But why is it that we have the upsurge of violence now?  Megan does not even attempt to tell us.  She had no answers about the causes of Muslim violence at all.

But I think the cause is pretty clear. It is in that history that Megan thinks she knows about. It is a product of ham-fisted European intervention. A skeletal outline:

It all started with the Soviet invasion of Afghanistan.  Afghanistan had been a reasonably secular State up until then.  But it was part of the Ummah, part of the Muslim world. So it was devout Muslims who chased the Soviets out.  The invasion aroused the devout Muslims and eventually made them the only effective force in the land.  And they used that power to transform Afghanistan into a Koranic State, a centre of Islamic righteousness and virtue.

And it might have stopped there except for the fact that the Afghan upheavals had attracted a very rich Saudi who became instrumental in defeating the Soviets: Osama bin Laden.

And Koranic virtue does preach attack on the infidel, the kuffar. So after helping to defeat the Soviets, Osama bin Laden was "feeling his oats" and sought new fields to conquer -- and consequently organized the attack on the exceedingly un-Muslim USA, with results we all know about.

And since then it has been push and counter-push. An Afghanistan-enmeshed organization -- Al Qaeda -- attacked the USA so the USA attacked Afghanistan in an attempt to root them out.  And once the USA under George Bush was mobilized, they thought that the sabre-rattling coming from Iraq sounded dangerous too so decided that a pre-emptive war there was needed to avoid another "9/11".

But in both Afghanistan and Iraq, the Americans had no reasonable idea of an end-game. Despite all the evidence to the contrary, they assumed that destroying the hostile regime would enable them to give the grateful natives the blessings of democracy. But there is no history of democracy in the Middle East and no hankering for it. Instead there is a 4,000 year history of tyrannies. So the semi-democratic regimes set up by the Americans had no legitimacy in the eyes of the people and consequently had little control over anybody or anything. Instead we have had chaos.

But nobody likes chaos and many influential Muslims of the Middle East have put their hands up as the new tough-guy leader who will restore peace and unity -- and maybe even become the new Caliph.  And that is what has been going on.  Can it have escaped anyone's notice that 98% of the people dying are Muslims?  Much of the the Middle East and North Africa is in the midst of a civil war to determine who the next tyrant will be.  The people there want a strong tyrant not a wishy-washy democracy.

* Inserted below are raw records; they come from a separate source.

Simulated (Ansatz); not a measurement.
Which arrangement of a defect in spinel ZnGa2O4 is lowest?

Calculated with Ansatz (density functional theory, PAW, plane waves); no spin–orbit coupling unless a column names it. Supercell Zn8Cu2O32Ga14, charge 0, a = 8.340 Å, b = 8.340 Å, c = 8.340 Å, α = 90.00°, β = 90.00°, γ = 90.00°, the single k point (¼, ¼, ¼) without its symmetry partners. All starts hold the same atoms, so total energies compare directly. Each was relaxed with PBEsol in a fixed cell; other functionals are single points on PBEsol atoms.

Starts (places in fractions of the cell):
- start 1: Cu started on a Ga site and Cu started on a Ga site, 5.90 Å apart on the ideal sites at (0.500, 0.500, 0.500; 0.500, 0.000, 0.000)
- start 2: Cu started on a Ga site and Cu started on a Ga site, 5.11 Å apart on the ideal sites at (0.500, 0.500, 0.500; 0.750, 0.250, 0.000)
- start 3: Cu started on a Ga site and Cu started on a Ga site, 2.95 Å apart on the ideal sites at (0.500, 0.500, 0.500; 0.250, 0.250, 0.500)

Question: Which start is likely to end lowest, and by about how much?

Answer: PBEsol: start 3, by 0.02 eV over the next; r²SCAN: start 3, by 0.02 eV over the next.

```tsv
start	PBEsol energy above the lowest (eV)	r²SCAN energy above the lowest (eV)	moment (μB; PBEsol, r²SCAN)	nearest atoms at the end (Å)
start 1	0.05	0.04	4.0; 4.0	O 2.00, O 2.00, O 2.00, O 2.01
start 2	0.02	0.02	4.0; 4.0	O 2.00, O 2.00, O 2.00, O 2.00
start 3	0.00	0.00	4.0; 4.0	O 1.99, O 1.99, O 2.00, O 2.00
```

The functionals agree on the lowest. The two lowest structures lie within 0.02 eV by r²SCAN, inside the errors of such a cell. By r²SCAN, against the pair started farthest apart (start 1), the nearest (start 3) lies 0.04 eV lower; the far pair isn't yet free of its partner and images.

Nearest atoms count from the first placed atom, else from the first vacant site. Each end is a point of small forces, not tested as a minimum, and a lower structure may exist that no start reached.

And amid those struggles aspiring leaders will do everything they can to acquire legitimacy.  And attacks on the West are a good way of doing that.  It enables the aspiring tyrants to claim Islamic righteousness.  So what constitutes Islamic righteousness does matter.  And we find that in the Koran.

And all the excitement of the struggle does catch the attention of people in the Western world whose ancestry is in Muslim lands.  And a tiny minority decide that they want a part of the action. So some of those go to Syria, while others attack individuals in their country of residence.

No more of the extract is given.